NEW YORK (CNNfn) - There may be help on the horizon for U.S. steelmakers, but it won't get here soon enough for LTV Steel Corp.'s Cleveland West plant.|
The mill in the bankrupt steelmaker's hometown is set to be closed, very likely for good, by noon Saturday, idling about 900 employees and taking about two million tons of steelmaking capacity out of the market.
The problem for the plant is a one-third drop in steel prices during the last year due to the weakening demand for steel from major customers, such as the automakers, coupled with rising competition from both imports and non-union "mini-mills." The minimills make coils of steel sheet from scrap rather than the raw materials that integrated plants, such as Cleveland West plant use.

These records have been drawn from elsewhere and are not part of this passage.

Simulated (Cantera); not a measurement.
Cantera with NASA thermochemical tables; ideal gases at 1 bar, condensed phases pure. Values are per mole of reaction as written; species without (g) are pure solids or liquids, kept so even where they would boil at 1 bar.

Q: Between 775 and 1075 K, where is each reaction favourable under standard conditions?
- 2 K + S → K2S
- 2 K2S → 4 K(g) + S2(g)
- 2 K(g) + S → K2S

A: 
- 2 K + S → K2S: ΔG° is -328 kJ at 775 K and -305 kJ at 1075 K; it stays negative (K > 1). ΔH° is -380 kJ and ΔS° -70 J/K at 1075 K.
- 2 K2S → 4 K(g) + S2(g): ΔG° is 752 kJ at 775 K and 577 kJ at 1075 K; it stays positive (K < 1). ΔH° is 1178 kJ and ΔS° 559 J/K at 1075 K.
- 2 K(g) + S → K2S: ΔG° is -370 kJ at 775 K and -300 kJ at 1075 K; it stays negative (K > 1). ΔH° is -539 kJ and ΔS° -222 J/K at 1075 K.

But the shutdown comes just more than a week after the Bush administration announced it would take the first step in trade cases that could erect barriers to steel imports due to allegations that overseas producers are dumping product here. The Commerce Department's International Trade Commission, which is investigating the dumping complaints, had already imposed new duties on steel from 11 nations in early May.
U.S. steel prices have fallen by about a third in the last year, but import limits and plant closures could help turn that around.|
The closing of the Cleveland plant also comes on the heels of the motion by LTV on Monday asking a bankruptcy court to void its contract with the United Steelworkers union. That request, if accepted, would allow it to shift some of its health care costs to its employees and retirees, and save more than $250 million a year.
The union has voted to fight the move. A crippling if not fatal strike is possible if the contract is voided, although union officials insist they can reach an agreement that will help the company find the savings it needs without hurting members and retirees.
Union leadership is concerned about granting concessions because other unionized steelmakers have put the USW on notice they expect to be given any relief won by LTV. But they say that LTV should be able to get the help it needs from the trade cases and from legislation it says it expects to get through Congress later this year.
"It defies reason to abandon a cooperative effort at exactly the time when we have secured the administration's cooperation in
getting the kind of government action it's going to take to save LTV," said Leo Gerard, the USW president, in a statement Monday. The two sides confirmed Tuesday they'll meet at the negotiating table again Thursday.
LTV executives said that any help they could see from the trade cases or legislation being pushed by the USW in Congress will come too late to help them meet a $100 million payment due in September, another payment due in December, or stem the ongoing losses estimated at more than $1 million a day.
"If government help comes, it'd be wonderful, it'd be long overdue," said Mark Tomasch, spokesman for LTV. "But the cavalry is not just over the hill. We have neither the time or money to wait."
Mill closings could help spur profits
But LTV's woes, and the problem of some of the nation's other steelmakers, gives some analysts hope that there will be good times ahead for those that can weather the current storm.
"I think steel's going to recover to robust profitability for surviving companies for the most part due to reduction in supply," said John Tumazos, analyst with Bernstein.
Chris Olin, an analyst for Cleveland-based Midwest Research, said that if LTV does close, and takes its total 8.4 million tons of annual capacity out of the market, it should be the lift needed by a number of troubled steelmakers, and that healthy profits could quickly return at the more efficient integrated steelmakers, such as the US Steel Group, a unit of USX Corp. (X: down $0.13 to $21.01, Research, Estimates)
Olin said the price of a ton of "hot-rolled" steel, the most basic form of sheet steel, is down to the $230 to $240 range today from a $340 in April 2000. He believes it could be back up to nearly $300 by the end of the year.
"We've already seen a lot of capacity come out of market," said Olin. "I think clearly we're near a noticeable bottom. We've been recommending these stocks even without the (Bush administration move) on imports. Should we see even some upturn in demand, we should get much higher prices in the fourth quarter."
But some other analysts don't see as strong a prospect for the industry, even if LTV closes and the administration does win some barriers on imports.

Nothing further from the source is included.